In the past few days, however, it has become evident to me that I no longer have a strong enough political base in the Congress to justify continuing that effort. As long as there was a base, I felt strongly that it was necessary to see the constitutional process through to its conclusion, that to do otherwise would be unfaithful to the spirit of that deliberately difficult process, and a dangerously destabilising precedent for the future.

But with the disappearance of that base, I now believe that the constitutional purpose has been served, and there is no longer a need for the process to be prolonged.

I would have preferred to carry through to the finish whatever the personal agony it would have involved, and my family unanimously urged me to do so. But the interests of the nation must always come before any personal considerations.

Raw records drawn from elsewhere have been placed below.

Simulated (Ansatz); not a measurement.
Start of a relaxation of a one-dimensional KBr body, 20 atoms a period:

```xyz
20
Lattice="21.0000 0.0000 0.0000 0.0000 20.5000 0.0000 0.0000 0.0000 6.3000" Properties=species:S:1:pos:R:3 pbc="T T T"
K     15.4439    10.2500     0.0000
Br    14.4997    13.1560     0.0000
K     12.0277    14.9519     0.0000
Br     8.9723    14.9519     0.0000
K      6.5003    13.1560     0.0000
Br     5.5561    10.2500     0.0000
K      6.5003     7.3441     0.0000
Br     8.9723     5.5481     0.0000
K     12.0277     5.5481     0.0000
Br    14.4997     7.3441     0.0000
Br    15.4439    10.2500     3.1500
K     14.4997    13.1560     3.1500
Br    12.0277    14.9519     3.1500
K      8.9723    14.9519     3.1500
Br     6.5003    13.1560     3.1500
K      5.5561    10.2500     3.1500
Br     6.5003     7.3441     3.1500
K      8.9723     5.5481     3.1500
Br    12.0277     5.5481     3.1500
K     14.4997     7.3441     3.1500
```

I have never been a quitter. To leave office before my term is completed is abhorrent to every instinct in my body. But as President, I must put the interest of America first. America needs a full-time President and a full- time Congress, particularly at this time with the problems we face at home and abroad.

To continue to fight through the months ahead for my personal vindication would almost totally absorb the time and attention of both the President and Congress in a period when our entire focus should be on the great issues of peace abroad and prosperity without inflation at home.

Therefore, I shall resign the presidency effective at noon tomorrow. Vice-President Ford will be sworn in as President at that hour in this office.

As I recall the high hopes for America with which we began this second term, I feel a great sadness that I will not be here in this office working on your behalf to achieve those hopes in the next two-and-one-half years. But in turning over direction of the government to Vice-President Ford, I know that the leadership of America will be in good hands. In passing this office to the Vice-President, I also do so with the profound sense of the weight of responsibility that will fall on his shoulders tomorrow.

As he assumes that responsibility, he will deserve the help and support of all of us. The first essential is to begin healing the wounds of this nation; to put the bitterness and divisions of the recent past behind us and to rediscover those shared ideals that lie at the heart of our strength and unity.

By taking this action, I hope that I will have hastened the start of that process of healing which is so desperately needed in America.

I regret deeply any injuries that may have been done in the course of the events that led to this decision. I would say only that if some of my judgements were wrong, and some were wrong, they were made in what I believed at the time to be the best interest of the nation. To those who have stood with me during these past difficult months, to my family, my friends, to many others who joined in supporting my cause because they believed it was right, I will be eternally grateful for your support.

And to those who have not felt able to give me your support, let me say I leave with no bitterness toward those who have opposed me, because all of us, in the final analysis, have been concerned with the good of the country however our judgements might differ.

For more than a quarter of a century in public life I have shared in the turbulent history of this era. I have fought for what I believed in. Sometimes I have succeeded and sometimes I have failed, but always I have taken heart from what Theodore Roosevelt once said about the man in the arena, "whose face is marred by dust and sweat and blood, who strives valiantly, who errs and comes short again and again because there is not effort without error and shortcoming, but who... at the best knows in the end the triumphs of high achievements and who at the worst, if he fails, at least fails while daring greatly."

To have served in this office is to have felt a very personal sense of kinship with each and every American. In leaving it, I do so with this prayer: May God's grace be with you in all the days ahead.